Heavy Rain Playstation 3 Review

1st March 2010 - The first quarter of 2010 starts off with a bang with many AAA titles launched, amongst them, Quantic Dream’s “interactive drama” Heavy Rain exclusively for the Playstation 3. With previous adventure games such as Omikron: The Nomad Soul and Fahrenheit (a.k.a Indigo Prophecy) under Quantic Dream’s belt, Heavy Rain builds upon Fahrenheit’s “elastic” story telling premise and further pushes the boundaries with next-generation graphics.  Released on the 25th February 2010 in Australia, this thrilling adventure game with a dark subject matter and mature tone weaves a very engrossing tale featuring a unique control system and boasting a dynamic storyline with numerous endings all shaped by the decisions and actions of the player.



The central core of Heavy Rain is in its storytelling and the dark themes it touches throughout the 5-7 hour ride. The main tag line, “how far will you go to save the one you love?” is heavily emphasized throughout with most attention placed on the lead character, Ethan Mars. The other three playable characters, Scott Shelby, Madison Paige and Norman Jayden each develop the story through their unique perspectives in tracking down the Origami Killer. I won’t dwell on too much on the story since that is central to the Heavy Rain experience but will say that its plot thankfully avoids taking a supernatural or occult route to wrap things up though expect some plot points unexplained. Control of each character is the same though Norman Jayden’s ARI does add a nice touch, adding a unique detective experience different from the other characters.


One of Heavy Rain’s uniqueness is its control scheme, devoid of HUDs and inventory management which most adventure games commonly have. The prologue chapter gives you a brief run through of the icons and types of commands you will be prompted throughout the game. Movement is triggered by R2 and your analogue sticks. The left stick is responsible for turning your character’s head to focus on different objects while the right stick is used to interact with them. Every so often prompts will ask you to press repeatedly a certain button, hold a series of buttons down, rotate your analogue sticks in certain motions or even utilize the six-axis motion control. The camera view is doesn’t get in the way of the action since you can switch at will to alternative camera angles, assisting in navigating your character to points of interest.


Heavy Rain definitely fits the term “interactive drama” since at times; it really does feel like you are watching a dark thriller movie instead of playing a game. The ability to listen to your character’s thoughts greatly establishes the atmosphere as they battle through various emotions such as fear, regret and determination. Hints also come through your character’s thoughts for those stuck on what how to proceed. From a game play point of view, the puzzles in the game are fairly simple to solve and they often have multiple solutions. The remaining sequences are quick time event driven but uniquely, there isn’t that much pressure to complete them all successfully, depending on how you want the story to play out. Failing some crucial events does lead to a character’s death but this simply shapes how your ending will turn out. The developer’s vision was for a player to play through the game without backtracking and reloading past saves, so if you fail a quick time event, you are supposed to suck it up and keep going. One major point to note is that throughout the game, the player will be challenged to make decisions which early on, only make slight impacts to how the plot turns out but towards the last half of the game, stakes are raised and potentially could mean whether a character dies, or is missing at the finale chapter.

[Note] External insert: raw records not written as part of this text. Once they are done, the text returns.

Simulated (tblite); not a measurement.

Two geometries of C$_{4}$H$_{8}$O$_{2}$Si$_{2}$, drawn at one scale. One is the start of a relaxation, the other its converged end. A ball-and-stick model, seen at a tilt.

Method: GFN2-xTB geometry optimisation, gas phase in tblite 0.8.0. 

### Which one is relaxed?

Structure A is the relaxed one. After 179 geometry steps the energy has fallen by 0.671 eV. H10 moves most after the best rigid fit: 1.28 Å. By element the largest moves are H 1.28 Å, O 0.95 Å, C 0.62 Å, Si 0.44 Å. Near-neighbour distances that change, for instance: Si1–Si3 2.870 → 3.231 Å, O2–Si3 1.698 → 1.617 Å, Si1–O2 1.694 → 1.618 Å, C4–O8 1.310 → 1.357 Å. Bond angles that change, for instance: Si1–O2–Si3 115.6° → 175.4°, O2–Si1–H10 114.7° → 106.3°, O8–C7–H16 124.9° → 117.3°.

Heavy Rain’s graphics definitely impresses, the motion captured scenes are very lifelike and fluid. The overall colour palette focuses on drab grays and browns, emphasizing both the non-stop rain and dark subject matter with the prologue chapter contrasting with vivid colours. Interestingly the game avatars are modeled very well on their respective voice actors. When the game shifts between characters, the loading screens feature high resolution models of the character’s face, showing lifelike resemblance with great texture quality; each wrinkle, pore and hair is modeled exceptionally well. Frame rate is stable with very little slowdown or screen tearing and the crowd scenes are handled well, although background people models get recycled, so it’s not uncommon to pass by multiple blue vested men or female Asian ladies wearing the same grey shiny cocktail dress. There are some strange graphical glitches however; texture pop-in occurs occasionally and sometimes characters will walk through people as well. With the 1.01 patch people have noticed freezing issues and bugs though I did not have any issues.



The orchestral soundtrack enhances the mood of the game, often providing the suspense during dangerous moments and thumping heart beats during tense or stressful moments especially for poor Ethan Mars. All dialogue is voiced and the voice actors try to inject as much emotion as possible. The children’s voices are a bit strange and some secondary characters have a few odd accents, possibly since its mostly European actors mimicking American accents. Occasionally I did encounter the sound cutting out, interrupting conversations which does hamper the experience.



The core value of this game lies in its engrossing storytelling experience. The first play through will probably last between 5 to 7 hours, a very lengthy thriller/detective movie indeed. Bonus extras such as movie clips and concept art are unlocked as you progress and you are able to play previous chapters of the story should you wish. With the game boasting multiple endings and the ability to shape your own experience based on how you play, there is some purpose to play the game multiple times, trying the different decision paths but the overall story arc still stays the same and the killer appears to be fixed no matter what decisions you make. There is some DLC planned for this game which will help flesh out the Heavy Rain universe but unless you are a real fan of adventure games or love trophy hunting, after your first play through you probably won’t be playing it again anytime soon. This is definitely worthy of a rental at the very least.



Quantic Dreams should be commended for the direction they’ve taken this adventure game, with a focused story and strong plot whilst giving the player interactivity and freedom to shape their own experience. The graphics, character modeling and texturing is top notch, delivering an immersive experience. Although one could argue it relies too heavily on quick time events, on its easiest setting the controls aren’t that complex to decipher and there is no punishment for failure. Great adventure games are a rare breed on consoles so Heavy Rain is a worthy addition to the genre and to the Playstation 3’s library. One caveat is that the game is quite short, able to be finished in less than 10 hours leaving you to collect trophies or do multiple play throughs to watch missed scenes. Whilst this may not be everyone’s cup of tea, it is one game Playstation 3 owners should experience. Heavy Rain does offer a glimpse to the direction next-generation adventure games may take. This is definitely one game you should try and a recommended buy for fans of the adventure genre.


AAG SCORE: 8.5/10



+ Graphics, voice acting and motion capture are all done very well

+ Plot is engaging and engrossing.

+ Background music captures the tension and supports the atmosphere well.



- Some graphical glitches present, texture pop-in.

- Short game taking only 5 – 7 hours to complete.

- Technical bugs (random freezing and crashing issues) mar the experience.